The bond market (also called the debt market or credit market) is a financial market in which the participants are provided with the issuance and trading of debt securities. This primarily includes government-issued securities and corporate debt securities, facilitating the transfer of capital from savers to the issuers or organisations requiring capital for government projects, business expansions and ongoing operations. 

Bonds can act, and are typically used as a portfolio diversifier.

Whilst some economists may believe that the current long period of global growth may be coming to an end, holding secure assets as part of an overall strategy, may provide a defensive position. Also, taking into consideration recent central bank interest rate rises (with more expected), bond returns could be deemed to be under threat. However, recent bond returns have been surprising with losses being limited.

So where can a bond investor find opportunities against such a backdrop? Caution may provide a sensible approach. Higher interest rates usually mean lower bond prices, but not necessarily negative total returns. As long as rates rise gradually and not by too much, bond investors can still make money if the coupon income (the yield paid by the bond) exceeds overall price declines. Therefore, high-quality bonds can still provide a good counterbalance in your portfolio in the event of a stock market reversal.
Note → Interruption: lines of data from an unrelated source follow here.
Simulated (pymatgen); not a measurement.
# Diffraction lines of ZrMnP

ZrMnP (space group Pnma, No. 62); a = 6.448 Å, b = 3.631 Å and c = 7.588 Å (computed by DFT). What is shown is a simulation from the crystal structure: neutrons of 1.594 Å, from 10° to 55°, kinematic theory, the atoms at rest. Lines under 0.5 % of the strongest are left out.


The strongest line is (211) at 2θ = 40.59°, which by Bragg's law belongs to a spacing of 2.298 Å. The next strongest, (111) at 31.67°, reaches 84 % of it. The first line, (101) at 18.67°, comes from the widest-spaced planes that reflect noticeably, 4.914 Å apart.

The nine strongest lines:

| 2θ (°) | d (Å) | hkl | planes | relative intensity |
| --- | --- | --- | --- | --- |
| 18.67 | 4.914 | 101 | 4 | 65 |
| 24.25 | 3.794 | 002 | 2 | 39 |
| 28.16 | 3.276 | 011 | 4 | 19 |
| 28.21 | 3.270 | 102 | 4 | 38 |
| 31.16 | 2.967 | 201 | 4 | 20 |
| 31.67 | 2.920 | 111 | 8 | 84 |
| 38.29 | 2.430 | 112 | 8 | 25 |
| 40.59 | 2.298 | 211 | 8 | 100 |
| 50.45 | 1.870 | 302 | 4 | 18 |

Bond investments are generally seen as being ‘smart money’ and less prone to the type of speculation seen in stocks or commodities. As a result, bonds actually do have a fairly strong track record as an economic predictor, and for that reason, they are often used by economists as a leading indicator. If nothing else, the bond market can provide a gauge of the consensus expectation regarding the economy at any given point, even if that expectation sometimes proves incorrect.

The best way to use bonds to predict the economy is to look at the yield curve.

The yield curve represents the yields paid by bonds of varying maturities (typically from 3 months to 30 years) plotted on a graph. This will typically slope upward, since investors demand higher yields for longer-term bonds. Since yields for bonds of all maturities change every day due to market fluctuations, the shape of the yield curve is always changing and these changes provide an insight into the economic outlook.

The performance of short-term bonds (those with maturities of 2 years or less) are most directly impacted by expectations regarding future central bank policies with regard interest rate movements. In contrast, the performance of longer-term bonds (which are more volatile than their short-term counterparts) are largely driven by the outlook for inflation and economic growth. The important aspect of this relationship is that while short-term yields are pinned to some extent by expectations for rate policy, longer-term bonds experience higher volatility based on shifts in the broader outlook.

Expectations for the economy, therefore tend to have a strong influence on the shape of the yield curve. In summary, a yield curve that is steep or becoming steeper is a sign of expectations for improving growth; whilst a yield curve that is flat (or becoming flatter) is a sign of expectations for slowing growth.

The yield curve can be used as a tool, but be wary that it can give false signals. Like any freely traded financial asset, bonds can be influenced by central bank policy, investor emotions, and other undetermined factors.